BRENDON CANT brendon at iinet.net.au
Wed Mar 11 02:17:04 CET 2009



Applying ‘insurance’ dressings of nutrients in case the paddock is
responsive can be very wasteful of fertiliser dollars, says Dr Bill Bowden
of the Department of Agriculture and Food WA (DAFWA).

For example, applying a nitrogen/phosphorus/potassium compound to a whole
paddock when only 25 per cent of the area is responsive to potassium,
represents wasting money on potassium on 75 per cent of the paddock.

Speaking at the recent WA Agribusiness Crop Updates in Perth, Dr Bowden,
recipient of the Grains Research and Development Corporation (GRDC) Western
Region Seed of Light Award 2009, for excellence in communication, spoke on
the topic of ‘Fertilising in a changing price environment’.

The Crop Updates, organised by DAFWA and supported by the GRDC, allow
researchers, consultants, grower groups and agri-business advisers to catch
up on the latest research and trial results.

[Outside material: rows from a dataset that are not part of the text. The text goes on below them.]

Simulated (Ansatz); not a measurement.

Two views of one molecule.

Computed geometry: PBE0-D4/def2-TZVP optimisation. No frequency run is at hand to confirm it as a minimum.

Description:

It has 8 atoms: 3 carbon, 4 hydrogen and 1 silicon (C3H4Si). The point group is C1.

Dr Bowden said that high fertiliser prices in the spring of 2008 presented
growers with the dilemma of spending two to three times more on fertiliser
or buying half to one third of their usual quantity.

He indicated this had the positive effect of forcing them to rethink their
fertiliser strategies and at the same time re-examine how fertiliser
expenditure fitted into the overall farm budget.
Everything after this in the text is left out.